By Lauren Terrell
“I will never be friends with Will*! He has a funny looking hand, and I will never play with him!”
my 4-year-old passionately declared the moment she climbed in the backseat of our car
after her first day of pre-k. I froze, eyes wide, mouth open. My eyes flicked to the rearview
mirror where I could see my little girl, scowling, arms crossed over her new navy dress with the
words “BE KIND” spelled out in sequins. Where had I gone wrong? How had I missed the signs
that I was raising a monster?? What were the magic words I had to say to reverse this
immediately?After every tactic I knew to compel my daughter to show empathy toward Will was
met with an outright dismissal, I ended with a clear demand: “I want you to be kind
to everyone because everyone is important.”
“I knooooooww-uh! STOP TALKING!”
Confirmed: I was raising a monster.
That afternoon, as she watched Daniel Tiger (singing, “In some ways we are different, but
in so many ways, we are the same” in the background), I ordered no less than 10 Everyone
Has Equal Value- themed picture books to subtly slide into our bedtime story rotation. I added
movies to our queue with diverse heroes, researched places we could go as to expose her to
all kinds of people. And I signed our family up for a Meals on Wheels route.
I wish I could say she went back to school the next week and invited Will over for
a play date. But I learned that I can’t teach love in one day. There were no magic words I could say.
The truth is, my work on this subject will never be done. Not after reading all the books, watching
all the movies, and delivering all the meals. Not even after she got in the backseat one day in May
and announced, “Will is actually my friend!”

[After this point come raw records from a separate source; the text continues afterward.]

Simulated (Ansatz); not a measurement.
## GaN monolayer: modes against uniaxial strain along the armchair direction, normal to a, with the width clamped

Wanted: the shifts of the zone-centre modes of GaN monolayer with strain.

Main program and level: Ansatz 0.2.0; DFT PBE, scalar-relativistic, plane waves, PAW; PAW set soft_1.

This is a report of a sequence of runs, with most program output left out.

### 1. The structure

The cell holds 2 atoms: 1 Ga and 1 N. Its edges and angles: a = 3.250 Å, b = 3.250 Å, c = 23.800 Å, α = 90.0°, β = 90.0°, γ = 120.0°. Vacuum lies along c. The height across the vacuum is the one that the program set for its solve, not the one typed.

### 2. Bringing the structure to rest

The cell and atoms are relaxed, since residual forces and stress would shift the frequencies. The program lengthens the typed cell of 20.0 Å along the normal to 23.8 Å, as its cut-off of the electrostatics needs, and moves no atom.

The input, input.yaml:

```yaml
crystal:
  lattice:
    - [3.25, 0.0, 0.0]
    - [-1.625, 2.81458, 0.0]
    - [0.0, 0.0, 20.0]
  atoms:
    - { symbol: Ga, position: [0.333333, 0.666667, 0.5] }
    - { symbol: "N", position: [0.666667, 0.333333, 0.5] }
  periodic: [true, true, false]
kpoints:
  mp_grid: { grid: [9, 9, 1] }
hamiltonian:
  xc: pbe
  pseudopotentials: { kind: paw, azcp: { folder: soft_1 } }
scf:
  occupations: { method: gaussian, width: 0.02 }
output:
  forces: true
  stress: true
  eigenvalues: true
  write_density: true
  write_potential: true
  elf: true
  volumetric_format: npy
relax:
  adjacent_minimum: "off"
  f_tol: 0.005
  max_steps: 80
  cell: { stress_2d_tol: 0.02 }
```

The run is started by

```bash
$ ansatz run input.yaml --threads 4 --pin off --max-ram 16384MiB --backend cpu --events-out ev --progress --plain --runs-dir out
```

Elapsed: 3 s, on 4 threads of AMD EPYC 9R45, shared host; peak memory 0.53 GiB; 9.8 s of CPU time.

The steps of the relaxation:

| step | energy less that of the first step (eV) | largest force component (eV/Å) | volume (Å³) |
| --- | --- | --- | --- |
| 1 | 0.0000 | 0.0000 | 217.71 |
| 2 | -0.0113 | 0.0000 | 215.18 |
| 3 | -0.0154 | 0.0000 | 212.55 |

Being intentional about the books we read, the people we interact with, the way I speak to and
about others—this is work I should have been doing all along—work I must continue doing the
rest of my life. We all have prejudices, fears, and biases. And we all have to be willing to
do the work needed to make sure the next generation is one defined by their ability to see
the intrinsic value in every person they meet.